- Lillian Evans ‘13
- Hometown: Copley, Ohio
- Major: Early Childhood Education
What makes Mount Union different from other colleges and universities is the environment. All of the professors care about how I am doing academically and personally.
Early Childhood Education Learning Objectives
With the theme “Caring Teachers Live What They Believe,” the program is marked by performance-based instruction and significant field experiences.
At Mount Union, early childhood education majors demonstrate core values such as:
- Appreciating childhood as a unique and valuable state of the human life cycle and valuing the quality of children's lives in the present, not just as preparation for the future;
- Basing our work with children on knowledge of child development and learning;
- Appreciating and supporting the close ties between the child and family;
- Recognizing that children are best understood in the context of family, culture, and society;
- Respecting the dignity, worth, and uniqueness of each individual (child, family member, and colleague); and
- Helping children and adults achieve their full potential in the context of relationships based on trust, respect, and positive regard.

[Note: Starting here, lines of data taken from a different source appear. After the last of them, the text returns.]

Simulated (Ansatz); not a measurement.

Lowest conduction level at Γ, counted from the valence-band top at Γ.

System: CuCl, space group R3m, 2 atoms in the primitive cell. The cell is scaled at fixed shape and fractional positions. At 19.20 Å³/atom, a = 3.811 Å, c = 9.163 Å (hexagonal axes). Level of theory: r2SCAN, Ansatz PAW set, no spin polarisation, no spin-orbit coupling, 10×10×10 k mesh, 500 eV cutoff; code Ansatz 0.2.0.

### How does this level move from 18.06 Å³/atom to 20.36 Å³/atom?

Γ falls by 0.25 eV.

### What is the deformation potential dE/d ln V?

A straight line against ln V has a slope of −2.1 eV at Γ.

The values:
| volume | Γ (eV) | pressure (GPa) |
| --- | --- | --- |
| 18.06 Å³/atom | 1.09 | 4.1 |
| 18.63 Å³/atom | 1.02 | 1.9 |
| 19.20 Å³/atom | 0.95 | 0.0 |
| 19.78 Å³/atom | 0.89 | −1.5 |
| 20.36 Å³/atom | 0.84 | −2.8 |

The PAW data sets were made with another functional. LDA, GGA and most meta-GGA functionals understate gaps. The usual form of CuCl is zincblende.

An early childhood education major prepares graduates for careers in schools, child care centers, coaching, human service professions, corporate training and other areas.
At Mount Union, an early childhood education degree, with additional coursework, leads to a license to teach prekindergarten through grade three. It also prepares candidates to specialize in early childhood growth and development.
If you can see yourself teaching at an elementary school or at a childhood center and understand the valuable state of the human life cycle known as childhood, you should check out the early childhood education major today!
The Teacher Education Program at Mount Union prepares competent, capable and caring teachers.
The common objectives developed in all program areas include:
- Candidates will demonstrate understanding of the subject matter areas and create meaningful learning experiences based on this knowledge.
- Candidates will demonstrate an understanding of each student’s cognitive, Social, physical, and emotional development and to create learning opportunities that support student academic development.
- Candidates will demonstrate the ability to recognize and value student diversity and the differences in how students learn and provide instruction to accommodate such diversity.
- Candidates will demonstrate the ability to develop instructional plans based on student's needs, curriculum goals and models, subject matter and community.
- Candidates will demonstrate pedagogical knowledge and skills and use this expertise to encourage each student to develop critical-thinking and problem-solving skills.
- Candidates will demonstrate the ability to create a classroom environment that facilitates learning and a climate that encourages fairness, positive social interactions, active learning, and self-motivation.
- Candidates will demonstrate effective verbal, nonverbal, written, technological, and media communication skills to support and enhance student learning.
- Candidates will demonstrate an understanding of the role of assessment and the use of formal and informal assessment strategies to evaluate student learning.
- Candidates will demonstrate the skills necessary for self-reflection and use this knowledge to analyze past experiences and pursue professional development opportunities.
- Candidates will demonstrate the ability to collaborate with students, candidates, parents, community members, and professional colleagues in order to support student learning and development.
- Candidate will demonstrate a sense of caring.